S&L policies are built on a series of technical foundations: product definitions, test procedures, efficiency metrics, and performance levels. Policymakers can increase alignment of product policies by improving the alignment of any of these building blocks. Approximately 18 products are currently comparable across major economies: they either have internationally aligned test procedures or have been the subject of a benchmarking study that establishes robust conversion factors among divergent test procedures. This paper discusses how the European Union (EU) compares to other major economies in product coverage for a set of 100 products and in policy stringency for these 18 comparable products. The paper also examines the costs and benefits of increasing the coverage and stringency of S&L policies in Europe to match world best levels.

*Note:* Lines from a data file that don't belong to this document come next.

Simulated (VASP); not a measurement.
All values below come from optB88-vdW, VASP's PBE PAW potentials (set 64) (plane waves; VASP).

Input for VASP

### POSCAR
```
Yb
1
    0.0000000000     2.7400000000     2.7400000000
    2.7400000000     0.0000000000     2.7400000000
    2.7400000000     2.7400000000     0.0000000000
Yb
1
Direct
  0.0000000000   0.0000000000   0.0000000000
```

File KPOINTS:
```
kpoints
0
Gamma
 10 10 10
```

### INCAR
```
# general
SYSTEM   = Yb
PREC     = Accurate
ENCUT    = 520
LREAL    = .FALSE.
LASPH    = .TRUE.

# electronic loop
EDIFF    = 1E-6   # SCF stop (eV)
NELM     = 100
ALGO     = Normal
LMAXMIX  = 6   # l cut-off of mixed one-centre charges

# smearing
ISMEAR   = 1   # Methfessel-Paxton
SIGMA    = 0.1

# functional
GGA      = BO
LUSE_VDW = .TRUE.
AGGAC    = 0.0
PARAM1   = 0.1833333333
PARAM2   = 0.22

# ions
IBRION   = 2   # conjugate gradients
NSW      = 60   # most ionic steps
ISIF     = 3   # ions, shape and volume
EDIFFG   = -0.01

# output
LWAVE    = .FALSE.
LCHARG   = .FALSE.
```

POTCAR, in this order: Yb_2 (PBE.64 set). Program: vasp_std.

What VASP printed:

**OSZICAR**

For those products whose S&L policies cannot currently be compared, this paper discusses concrete opportunities for increased alignment of the technical foundations or building blocks that underlie product policy, with a focus on implications for the EU. It builds on a study conducted by The Policy Partners for CLASP, which presents the largest and most comprehensive comparison of minimum energy performance standards (MEPS) and energy labels ever compiled. It covers nine major economies Australia, China, the European Union, India, Indonesia, Mexico, Russia, South Africa and the United States and more than 100 products across eight different product areas. The analysis describes which product policies are comparable across economies, which are not, and which could be.